For tourists on shoe-string budgets, Paharganj is usually the first introduction to India. Often it is a difficult and depressing introduction.
Located conveniently close to the railway station, this area of Delhi is a mess of ramshackle buildings, signalling quite clearly the tourist's arrival into the third world.
Main street area, just outside Delhi Railway station
Street view further ahead
There is a bazaar area near the station, where there are small eateries and many tour operators. This market has had a total make-over, and now houses a smart-looking set of shops that sell everything a tourist needs - inexpensive food, fruits, suitcases, chain padlocks for safety, money purses, toiletries etc. And of course, there are many shops offering hotel, road transport, train and flight ticket booking.
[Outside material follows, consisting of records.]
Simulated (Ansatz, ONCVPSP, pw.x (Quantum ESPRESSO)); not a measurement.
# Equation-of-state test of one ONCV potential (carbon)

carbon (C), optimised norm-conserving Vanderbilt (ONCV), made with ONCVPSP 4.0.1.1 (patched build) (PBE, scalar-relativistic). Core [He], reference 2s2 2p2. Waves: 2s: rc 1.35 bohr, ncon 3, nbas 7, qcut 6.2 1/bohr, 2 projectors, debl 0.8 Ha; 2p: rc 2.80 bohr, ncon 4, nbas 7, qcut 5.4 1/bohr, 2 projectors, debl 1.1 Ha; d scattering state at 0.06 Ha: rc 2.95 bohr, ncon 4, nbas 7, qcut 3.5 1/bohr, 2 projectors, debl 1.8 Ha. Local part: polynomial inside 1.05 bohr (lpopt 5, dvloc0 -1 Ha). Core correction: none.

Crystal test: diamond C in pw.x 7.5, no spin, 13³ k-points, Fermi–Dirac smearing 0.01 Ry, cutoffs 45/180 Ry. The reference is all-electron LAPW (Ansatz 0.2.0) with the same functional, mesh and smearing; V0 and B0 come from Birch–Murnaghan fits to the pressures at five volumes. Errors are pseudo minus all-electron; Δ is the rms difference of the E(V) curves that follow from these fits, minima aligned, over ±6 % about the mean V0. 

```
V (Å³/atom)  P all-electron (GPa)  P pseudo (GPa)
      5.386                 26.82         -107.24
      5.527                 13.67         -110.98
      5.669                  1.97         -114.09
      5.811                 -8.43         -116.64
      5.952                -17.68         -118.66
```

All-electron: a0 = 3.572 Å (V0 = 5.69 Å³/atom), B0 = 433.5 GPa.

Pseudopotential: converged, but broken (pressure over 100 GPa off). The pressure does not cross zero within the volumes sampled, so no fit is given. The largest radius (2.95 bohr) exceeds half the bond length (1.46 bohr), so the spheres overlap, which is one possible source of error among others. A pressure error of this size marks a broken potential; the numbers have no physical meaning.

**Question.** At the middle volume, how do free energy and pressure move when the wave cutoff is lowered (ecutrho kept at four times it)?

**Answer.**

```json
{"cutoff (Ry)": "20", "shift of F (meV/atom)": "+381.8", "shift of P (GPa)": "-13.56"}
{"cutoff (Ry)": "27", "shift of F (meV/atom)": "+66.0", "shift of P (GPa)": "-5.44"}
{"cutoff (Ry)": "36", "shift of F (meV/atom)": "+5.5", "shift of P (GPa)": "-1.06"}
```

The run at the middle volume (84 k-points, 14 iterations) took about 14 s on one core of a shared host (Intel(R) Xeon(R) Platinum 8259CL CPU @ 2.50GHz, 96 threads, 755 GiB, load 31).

Amrit Kaur Market, with uniform facades in blue and grey
Vaishno Dhaba and Bajaj Hotel, offering pure vegetarian fare
A typical Paharganj scam is to have a signboard that lets tourists think they have walked into a government tourist office. Although frankly, you have to be a very naive tourist to actually believe the hole-in-the-wall shop in this photo is something official :)
Shops with misleading signboards - the usual Paharganj scam
Similarly, this shop below, which is opposite the exit gate of the Railway station, says "Government Authorised", but I wonder what exactly they are authorised for!
Once you move a little away from the station area, you can see lots of lanes which have hotels and guesthouses in them. As far as I can tell, there seems to be no local population in this area, it has only hotel after hotel, and the only people you see are cooks, waiters, doormen, touts and other tourists. There are very few women around either.
This to me is the most depressing aspect of Paharganj - everything and everybody is geared to make money off tourists. If travel is about understanding local culture, the last place on the planet where you will find it is Paharganj, because this area is like an artificial zone that came up just to deal with tourists. You have to develop rhino armor-plating to deal with the insistent touts.
Typical street with hotel after hotel, facing each other.
Rooms are usually small and dingy, and naturally there are no views.
In the middle of this stuff, you sometimes come across "nicer" buildings with higher tariffs. The Ajanta for instance, has a colonial facade and a moustachioed doorman. There is something incongruous about these hotels, actually, because they are located on these small lanes where everything else around them is seedy. My opinion is, if you can afford to pay a little more money, then get out of this area and stay elsewhere (the tripadvisor site has lots of inexpensive little B&Bs where you can stay in nicer areas, I've stayed at several of them myself).
The Ajanta Hotel, which has an amusing 'wannabe' website with an American host introducing the hotel :)
To me actually the most interesting place in Paharganj was this tiny shop, which serves food to the staff who work at the shops and hotels. Here I found a bunch of guys getting on with their daily routine of cutting and chopping onions. They have a make-shift gas burner and by noon, they will have piping hot food ready. I would have liked to come back here at lunch hour to catch real people eating real food, and perhaps I would have heard a couple of interesting stories of migrants to Delhi.
Maa Bhagvati Restaurant, named after the goddess Kali
In spite of Paharganj being what it is, there are still lots of people who stay here. It thrives because it is very convenient for the rail station, and also because there is no other place in Delhi that will give you rooms at Rs 1000 or even less. Another positive aspect is that you get to meet lots of other tourists, backpackers mostly, and there's a sense of community that you get from those interactions. You can trade 'survivor' stories, laugh off your Delhi Belly with other victims, and admire 'veteran' tourists who have met and conquered Paharganj's seedy scams. In fact, these veterans won't stay anywhere else even if they can afford it :)
If you've made up your mind to stay in Paharganj, then I've heard good recommendations for Hotel Cottage Yes Please or Hotel Hari Piorko on the tripadvisor forums, but I haven't been there, so I don't know the tariff. My own pick for an inexpensive hotel would be the Ginger Rail Yatri Niwas, the budget hotel chain of the Taj group. It is located at the Railway Station, and is very convenient if you want to take the morning train to Agra. I've stayed at other Ginger hotels in India and they are smart, inexpensive and safe.